A friend who is a little famous is getting ready for his 50th college reunion by going through lists of his old classmates. Harvard is extremely good at picking applicants with potential to burnish the Harvard brand name, and then at encouraging them to help each other out. So I recognize quite a few of the names. But he’s decided that his classmate who accomplished the most in life is a guy he can’t recall ever meeting, Richard M. Stallman. He was probably too busy acing Math 55 homework problem sets. From Wikipedia:

Richard Matthew Stallman (born March 16, 1953), also known by his initials, rms,[1] is an American free software movement activist and programmer. He campaigns for software to be distributed in such a manner that its users have the freedom to use, study, distribute, and modify that software. Software that ensures these freedoms is termed free software. Stallman launched the GNU Project, founded the Free Software Foundation (FSF) in October 1985,[2] developed the GNU Compiler Collection and GNU Emacs, and wrote all versions of the GNU General Public License.

Stallman launched the GNU Project in September 1983 to write a Unix-like computer operating system composed entirely of free software.[3] …

In 1991, Linus Torvalds, a Finnish student, used the GNU’s development tools to produce the free monolithic Linux kernel. The existing programs from the GNU project were readily ported to run on the resultant platform. Most sources use the name Linux to refer to the general-purpose operating system thus formed, while Stallman and the FSF call it GNU/Linux.

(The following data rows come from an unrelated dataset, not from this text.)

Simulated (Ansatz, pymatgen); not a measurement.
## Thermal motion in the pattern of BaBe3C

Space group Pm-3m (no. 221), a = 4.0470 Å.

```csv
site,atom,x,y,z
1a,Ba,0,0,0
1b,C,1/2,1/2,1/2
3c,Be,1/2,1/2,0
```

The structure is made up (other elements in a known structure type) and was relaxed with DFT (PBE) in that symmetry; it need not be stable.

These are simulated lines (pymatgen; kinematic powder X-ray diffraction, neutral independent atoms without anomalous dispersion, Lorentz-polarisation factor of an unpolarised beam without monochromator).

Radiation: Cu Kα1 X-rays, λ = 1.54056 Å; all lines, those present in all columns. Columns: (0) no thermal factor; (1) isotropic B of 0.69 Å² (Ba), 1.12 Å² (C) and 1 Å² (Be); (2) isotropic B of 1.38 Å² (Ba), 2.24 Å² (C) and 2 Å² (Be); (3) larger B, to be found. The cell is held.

In 2019, Stallman got cancelled for nerdishly defending Marvin Minsky in the Jeffrey Epstein scandal. From Riverside Green:

Weekly Roundup: The Passion Of Saint iGNUcius Edition
Posted on September 16, 2019 by Jack Baruth

I was there, outside the Chinese restaurant, when Richard Stallman screamed and began to run from the raindrops.

It was early in 2001 and I was at MIT …

Dealing with GNU/Linux meant dealing with Richard Stallman, the eccentric genius who had guided the creation of pretty much everything but the Linux kernel itself. I say “eccentric”, but what I’m really saying is that Stallman is mentally ill. I don’t know the correct words to describe that illness, but it manifests itself in dozens of different ways, from extreme hydrophobia (fear of water!) to various disturbing habits of phraseology, communication, and physical behavior. Nobody who knows Stallman thinks he is sane. By the same token, nobody would doubt his intelligence. …

I mention all of this so you know precisely the sort of person who is in the middle of being crucified for “defending Epstein’s rape island” by his institutional rivals. …

It’s no different from the thousands of logical but emotionally uncomfortable things he has said and written over the past forty years. Stallman has no way to understand how people feel about something; he doesn’t feel that way. The community of actual computer scientists and clued-in tech people has long accepted this because—and I cannot emphasize this enough—Richard Stallman is responsible for computing as we know it.

In a world where Richard Stallman did not exist, neither would Apple, or the Android phone, or “cloud computing”, or Amazon.com. That’s just the tip of the iceberg. The world without Stallman would be a world where you still used a Windows 95 computer, where you paid real money for every single piece of software on it. Internet Explorer would be the browser. Computing would be limited to the upper-middle-class, the way it was in 1985. No matter how you are reading this website, both you and I are using systems which incorporate GNU software. Even if you’re using Windows, which nowadays runs on a very GNU-like operating system beneath the covers.

The idea of truly free software given to the world for humanitarian purposes would not exist without Stallman. He was the only person who ever had the thought. Which means it is more radical than calculus, heavier-than-air flight, the theory of relativity, or the atomic bomb. It took someone with Stallman’s particular blend of Promethean IQ and mentally handicapped social skills to push it all the way to reality. You live in Richard Stallman’s world, whether you like it or not. He has had more influence on how we communicate in 2019 than any other single human being currently living. Any sane society would consider him a national treasure of greater importance than Fort Knox, to be cherished and protected accordingly.

Naturally, our society has decided to crucify him. A young woman with an axe to grind has instigated a lynch mob through an astoundingly ill-conceived and illogical bit of emotionally dependent rhetoric:

There are so many things wrong with what Richard Stallman said I hardly know where to begin…

She totally can’t even! …

This behavior cannot go unchecked, simply because someone is seen as a “genius”. Remove men like Richard Stallman and, I’m sure, the many others that are now hiding. #MeToo showed us that they are not safe, not as isolated as we thought in their towers of power and prestige. Remove everyone, if we must, and let something much better be built from the ashes.

Built by whom, exactly? …

My friend says that if Harvard has a worthy purpose, it’s to provide an environment in which the occasional Richard M. Stallman can flourish.